Eductors (also known as jet ejector pumps or Venturi pumps) are an
efficient way to pump or move many types of liquids and gases.
Eductors generally utilize the kinetic energy of one species to
cause the flow of another. In operation, the pressure energy of the
motive liquid is converted to velocity energy by a converging
nozzle. The high velocity flow then entrains another species (such
as solids from the devolatilization unit 201). The mixture is then
converted back to an intermediate pressure after passing through a
diffuser. Eductors can also balance pressure drops and aid in
overall heat transfer.
[0118] In some embodiments, the eductor is used to convey the
material leaving the devolatilization unit 201 and entering the
reformer reactor 301 (such as eductor 266 shown in FIG. 2A). In
certain embodiments, the drive gas for this eductor is steam and/or
oxygen that is introduced into the reformer reactor 301.
[0119] An eductor 600 that can be used in particular embodiments is
depicted in FIG. 6, which is exemplary and non-limiting. With
reference to FIG. 6, generally solids and (if present) gases enter
as stream 601, which can be referred to as the motive phase. In
some embodiments, additional vapor is added in streams 610, which
collectively can be referred to interchangeably as the suction
fluid, the educted fluid, or the eductor drive fluid.
[0120] The eductor 600 in FIG. 6 is characterized by a first
cross-sectional area 640 and a second, smaller cross-sectional area
150. The area reduction causes a lower pressure, which creates a
suction effect to pull material forward. The material velocity
increases through the smaller area 150, and then returns to a lower
velocity downstream of the area reduction, according to a momentum
balance. Stream 190 exits the eductor 600.
[0121] Streams 610 are shown in FIG. 6 to enter at an angle denoted
620. This angle can be any angle but in some embodiments is greater
than about 0 degrees and less than about 90 degrees. An angle of 0
degrees produces co-incident flow of the suction fluid and the
motive phase, while an angle of 90 degrees produces perpendicular
injection of the suction fluid into the eductor. An angle of
greater than 90 degrees, and up to 180 degrees, represents
injection of the suction fluid in a direction flowing upstream
relative to the movement of the motive phase. Exemplary angles of
entry in various embodiments include angles between about 10 to
about 60 degrees, and in certain embodiments, the angle is about
any of 30, 35, 40, or 45 degrees.
[0122] While FIG. 6 shows two streams 610 entering the eductor 600,
other embodiments can include 1, 3, 4, 5, or more locations where
suction-fluid enters the eductor 600. By "streams 610" it is meant
any number of actual streams, including a single stream of suction
fluid. These different entries can all be characterized by the same
angle. Alternatively, different angles may be used.
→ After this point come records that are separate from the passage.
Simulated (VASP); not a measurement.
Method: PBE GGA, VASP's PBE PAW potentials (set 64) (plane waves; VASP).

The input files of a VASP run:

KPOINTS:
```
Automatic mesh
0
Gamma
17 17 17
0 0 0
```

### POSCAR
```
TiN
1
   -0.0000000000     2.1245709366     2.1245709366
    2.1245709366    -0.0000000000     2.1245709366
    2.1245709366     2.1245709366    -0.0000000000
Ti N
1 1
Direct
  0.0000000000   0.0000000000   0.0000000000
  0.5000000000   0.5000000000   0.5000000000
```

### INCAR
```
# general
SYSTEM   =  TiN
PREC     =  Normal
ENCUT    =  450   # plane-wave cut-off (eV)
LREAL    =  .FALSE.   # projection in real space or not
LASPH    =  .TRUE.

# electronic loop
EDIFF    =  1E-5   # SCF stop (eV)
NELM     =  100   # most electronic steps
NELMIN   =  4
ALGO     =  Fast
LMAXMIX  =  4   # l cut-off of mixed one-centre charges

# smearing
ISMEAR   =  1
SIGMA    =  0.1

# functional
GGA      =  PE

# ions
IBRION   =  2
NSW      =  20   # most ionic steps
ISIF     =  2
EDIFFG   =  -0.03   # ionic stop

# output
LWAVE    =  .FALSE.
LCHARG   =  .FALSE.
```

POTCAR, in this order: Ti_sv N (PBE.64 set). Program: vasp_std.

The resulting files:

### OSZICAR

[0123] According to embodiments of the present invention, stream
601 can be at least a portion of the solid-vapor mixture exiting
the devolatilization unit 201. Stream 601 can enter the eductor 600
by means of a single-screw (auger) conveyer, a twin-screw device,
or by any other means. Streams 610 can be one or more of steam,
oxygen, and air. The amount of steam or oxygen to inject by means
of streams 610 can be the amount that is desired for the steam
reforming and/or partial-oxidation steps downstream of the
devolatilization unit 201, or can be a different amount.
[0124] In addition to adding reactants to the process, streams 610
also can enhance mixing efficiency within the eductor 600, so that
species can be well-mixed upon entering the reformer reactor 301.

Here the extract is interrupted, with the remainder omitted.